Gov 2.0 and Madison, Part I: Government as a Platform in Madison

This is Part I of a three part series. What is this Gov 2.0 stuff I’m writing about, and how is it even relevant to Madison? We’ll use Madison Metro as an example application.

Gov 2.0 means different things to different people, but in the context I’ll be describing today, it means Tim O’Reilly’s “Government as a Platform”. And to narrow it down a bit more, I mean Government as a Platform in the technological sense, not in other senses[1].

O’Reilly’s Government as a Platform vision is one of Government thinking about itself not as the complete supply chain and distribution network, right up to running its own “retail” website, but building its technology and data services such that it can be a wholesaler as well.  Government can and should run front-end websites, but when it is building those websites and providing data to them, it should think about “how could we provide this data to someone else who wants to build this website.” There are some things that people and groups outside of government can do better than government, or that government just wasn’t going to do.

Yes, this gets dangerously close to the same intellectual underpinnings of outsourcing and privatization of core government functions, and to be clear, that’s not what I’m arguing for. Instead, I’m arguing for recognition that government can’t do everything, even if it wanted to. Furthermore, the world is not binary, with a clear line of “this should be public” and “this should be private”. In fact, the boundary layer can sometimes be a little bit fluid, and there can be space for multiple versions of the same thing. It should be permissible for government to do things that are valid for the private sector to do, and vice versa. If one side is doing it as well as could be expected, it may be the best thing is for the other to do is to stop spending time on it and focus on what it is best at or only it can do.

An example might make this more clear. Consider Madison Metro bus real-time location data, e.g. the GPS coordinates of every single Madison Metro bus right this instant. Metro wants this data for its own operational use, and the public wants a service that tells it when the next bus will arrive at a stop, which needs. Sure, a private company could have come in and contracted with Metro to outfit all buses with GPS trackers, and then sold the data to Metro, and created a subscription service to sell updates to the public. This didn’t happen for two reasons: one, the market for people willing to pay for bus updates is small, and two, Metro sees the real time bus updates as a public good and is willing to pay so anyone and everyone can have access to the updates.
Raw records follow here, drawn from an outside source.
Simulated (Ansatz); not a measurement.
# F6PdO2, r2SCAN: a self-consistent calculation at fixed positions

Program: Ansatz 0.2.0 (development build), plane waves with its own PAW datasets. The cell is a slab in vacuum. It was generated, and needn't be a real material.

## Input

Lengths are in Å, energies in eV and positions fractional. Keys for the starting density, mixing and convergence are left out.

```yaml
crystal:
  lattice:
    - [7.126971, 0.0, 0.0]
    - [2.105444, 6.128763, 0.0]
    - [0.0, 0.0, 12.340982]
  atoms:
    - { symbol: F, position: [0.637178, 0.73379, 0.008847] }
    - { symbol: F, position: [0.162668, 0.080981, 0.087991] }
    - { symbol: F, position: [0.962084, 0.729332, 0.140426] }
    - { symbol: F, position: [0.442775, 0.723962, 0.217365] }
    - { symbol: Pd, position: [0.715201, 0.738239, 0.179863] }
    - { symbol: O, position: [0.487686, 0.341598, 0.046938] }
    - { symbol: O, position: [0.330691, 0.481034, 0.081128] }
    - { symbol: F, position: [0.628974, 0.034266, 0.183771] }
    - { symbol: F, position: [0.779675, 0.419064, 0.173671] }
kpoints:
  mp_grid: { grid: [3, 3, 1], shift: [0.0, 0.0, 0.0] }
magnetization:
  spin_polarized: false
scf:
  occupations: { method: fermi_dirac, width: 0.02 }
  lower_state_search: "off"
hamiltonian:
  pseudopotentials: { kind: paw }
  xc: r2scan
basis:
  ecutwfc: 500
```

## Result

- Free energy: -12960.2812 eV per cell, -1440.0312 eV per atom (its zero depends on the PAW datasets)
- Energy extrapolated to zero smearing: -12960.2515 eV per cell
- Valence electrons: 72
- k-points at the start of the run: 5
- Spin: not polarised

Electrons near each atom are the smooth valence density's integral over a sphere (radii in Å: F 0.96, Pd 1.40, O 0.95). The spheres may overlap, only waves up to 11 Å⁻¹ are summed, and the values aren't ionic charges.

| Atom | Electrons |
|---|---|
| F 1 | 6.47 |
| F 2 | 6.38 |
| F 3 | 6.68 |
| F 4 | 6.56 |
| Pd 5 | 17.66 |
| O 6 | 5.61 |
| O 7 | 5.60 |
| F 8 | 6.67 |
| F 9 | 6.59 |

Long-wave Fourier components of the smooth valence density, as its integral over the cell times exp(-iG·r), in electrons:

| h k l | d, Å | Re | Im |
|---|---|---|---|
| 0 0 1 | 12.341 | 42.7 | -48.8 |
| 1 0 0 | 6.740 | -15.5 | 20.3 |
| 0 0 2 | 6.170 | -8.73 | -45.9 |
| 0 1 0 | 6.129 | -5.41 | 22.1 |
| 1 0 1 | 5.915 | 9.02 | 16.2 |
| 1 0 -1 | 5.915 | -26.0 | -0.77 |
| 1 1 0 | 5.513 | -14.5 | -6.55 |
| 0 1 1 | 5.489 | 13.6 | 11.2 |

Here’s where it gets relevant to Government as a Platform: Metro built (well, bought) a complete system to track and display the bus data on the web. Pretend for a moment that the web front is any good (it’s not) – for people with smart phones, it’s frustratingly unhelpful. The smart phone has built-in GPS, and knows exactly where it is, and in an ideal world, you’d just open up an app or a webpage and it would use the GPS from the phone, and the GPS data from Metro, and tell you what’s coming up with virtually no key strokes. And that’s exactly what people have done – BusRadar for Android Phones, Locomatix (as a demo project) or MadisonBus on the iPhone.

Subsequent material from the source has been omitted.